Running a Seaboard scenario gave me the opportunity to take out the SAL Standard No. 2 depot I built back in 2004, along with all the section and tool houses I built for an SCL Modeler article in 2008.


I made up this session as I went along.  The first thing I did was cut off the train on the main track and then pick up two empties on the Carsten’s lead.  Yes indeed, the Centipede will get around the 24-inch radius curve, but it looks pretty silly doing so.


Here, below, I’m pulling those two empties back to the main track.  I’ll put them on the head end, and then work the back end and spot a couple of cars at the cannery.


Now I’m back on the other end of the 16-foot layout.  First I’ll pull these loads from the cannery and then spot empties in their place.


Whoops!  As I was pulling the cars, and trying to take photos at the same time, one of the cars split a switch and turned over.  That’s an ACL car, so I’m sure my Seaboard crew could care less…


Speaking of oddballs, here’s an oddball car getting a workout.  This is a model of one of C&O’s rebuilt cement hoppers.  I built this model using an Intermountain hopper as my starting point and used Microscale decals for all the lettering.  It was a lot of fun to build.  Apologies for the poor lighting.


Here I have already dropped the loads and am spotting the empties.


Man, that is a big engine!


Now I’m on the City Track, pushing the loads and empties out so I can spot new cars.  I enjoyed getting all these southeastern cars out on the layout for a run.  This Central car (Central of Georgia, not New York Central) is an old Intermountain model that I rebuilt and painted.  The SAL AF-1 at far left is a Sunshine Models kit.


After pulling the Central car and that SAL auto car, I’m spotting that ACL vent on the City Track.
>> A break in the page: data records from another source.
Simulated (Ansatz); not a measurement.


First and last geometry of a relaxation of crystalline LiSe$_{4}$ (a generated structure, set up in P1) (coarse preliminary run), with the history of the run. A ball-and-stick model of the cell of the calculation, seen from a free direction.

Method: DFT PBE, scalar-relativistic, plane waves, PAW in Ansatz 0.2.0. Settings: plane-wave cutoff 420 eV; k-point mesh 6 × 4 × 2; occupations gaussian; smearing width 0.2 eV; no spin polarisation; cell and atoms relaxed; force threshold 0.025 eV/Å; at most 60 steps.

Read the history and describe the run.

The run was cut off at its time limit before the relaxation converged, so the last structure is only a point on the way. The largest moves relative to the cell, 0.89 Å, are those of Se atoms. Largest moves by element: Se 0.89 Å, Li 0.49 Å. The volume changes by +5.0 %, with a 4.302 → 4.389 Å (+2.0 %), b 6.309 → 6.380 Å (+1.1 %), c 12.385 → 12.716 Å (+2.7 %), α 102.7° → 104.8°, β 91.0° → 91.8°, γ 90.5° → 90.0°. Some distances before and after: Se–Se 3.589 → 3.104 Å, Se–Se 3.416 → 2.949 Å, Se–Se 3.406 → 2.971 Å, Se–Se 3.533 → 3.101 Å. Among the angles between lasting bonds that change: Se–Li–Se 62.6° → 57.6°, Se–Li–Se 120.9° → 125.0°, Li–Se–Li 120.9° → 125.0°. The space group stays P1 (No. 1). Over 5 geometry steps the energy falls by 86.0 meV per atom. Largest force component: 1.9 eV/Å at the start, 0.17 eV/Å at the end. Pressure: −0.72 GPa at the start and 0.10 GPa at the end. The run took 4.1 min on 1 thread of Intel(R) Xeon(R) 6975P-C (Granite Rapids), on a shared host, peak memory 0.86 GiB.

Finally I sorted a few cars on the sidings for the next train to pick up, then reassembled my train on the main track.  My train has now swelled to a whopping 12 cars.  The big Baldwin can easily handle them…if it doesn’t break down, which I understand the prototypes were prone to do.


After checking with the agent-operator, we can pull out and continue down the line.


SAL 5227 is bringing up the markers.  This is an Overland brass model that I bought when I was in college in 1986.  I have repainted it three times!


This session was a lot of fun.  I need to do an M&StL session next.

Here’s a parting shot.  Back in 2008 I was able to take a full day to photograph virtually the whole line from Savannah to Montgomery.  Back then, there were a lot of remnants of SAL heritage left.  Here’s a photo of one of my favorite depots, this one at Milan, Georgia.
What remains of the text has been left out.